If we consider a point on the central part of a contracting object as observed from earth, the point is continuously moving away from us as the object contracts. Moreover, light emerges from a deeper gravitational well as the object contracts. So, shouldn't contracting objects show a red shift? And if so it should be less towards the edges than towards the center, right?

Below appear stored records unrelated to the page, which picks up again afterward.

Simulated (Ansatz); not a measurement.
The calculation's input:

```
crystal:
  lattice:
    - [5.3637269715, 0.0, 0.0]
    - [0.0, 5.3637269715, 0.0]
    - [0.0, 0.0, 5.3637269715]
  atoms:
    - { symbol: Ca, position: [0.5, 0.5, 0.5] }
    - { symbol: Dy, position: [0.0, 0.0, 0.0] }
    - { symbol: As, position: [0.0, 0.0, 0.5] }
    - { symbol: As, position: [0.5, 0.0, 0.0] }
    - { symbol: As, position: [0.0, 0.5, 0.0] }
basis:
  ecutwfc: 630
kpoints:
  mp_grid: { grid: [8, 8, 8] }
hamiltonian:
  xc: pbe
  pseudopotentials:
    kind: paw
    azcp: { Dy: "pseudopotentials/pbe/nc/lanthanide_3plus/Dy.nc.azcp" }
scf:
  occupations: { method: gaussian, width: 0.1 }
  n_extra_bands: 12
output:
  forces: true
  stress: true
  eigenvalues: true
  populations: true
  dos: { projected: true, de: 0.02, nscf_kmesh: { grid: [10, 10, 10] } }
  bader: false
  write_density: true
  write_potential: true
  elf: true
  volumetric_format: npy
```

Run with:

Interesting question, Ok lets assume nothing interferes with the mean free path of light from the center of the contracting object. So in this case you would only have a gravitational redshift, but not a doppler shift, as this source is not contracting. Now if the emitter source is the surface of the object (the contracting part). Then yes this would have both a doppler shift due to movement away from the observer and a gravitational redshift. Climbing out of a higher gravity well. Not sure what your describing from the edge statement "And if so it should be less towards the edges than towards the center, right?" However simply put the amount of redshift due to gravity, is due to the difference in gravity between the emitter and source. Where doppler shift is due to rate of relative velocity from emitter and source. You should be able to pick your corresponding relations from there. Doppler shift [tex] f=\frac{c+v_r}{c+v_s}f_o[/tex] c=velocity of waves in a medium [tex]v_r[/tex] is the velocity measured by the source using the source’s own proper-time clock(positive if moving toward the source [tex]v_s[/tex] is the velocity measured by the receiver using the source’s own proper-time clock(positive if moving away from the receiver) Gravitational redshift [tex] \frac{\lambda}{\lambda_o}=\frac{1}{\sqrt{(1 - \frac{2GM}{r c^2})}} [/tex] G=gravitational constant c=speed of light M=mass of gravitational body r= the radial coordinate (measured as the circumference, divided by 2pi, of a sphere centered around the massive body) and just for completeness Cosmological redshift (due to expansion and contraction of the universe) [tex]1+Z=\frac{\lambda-\lambda_o}{\lambda_o}[/tex]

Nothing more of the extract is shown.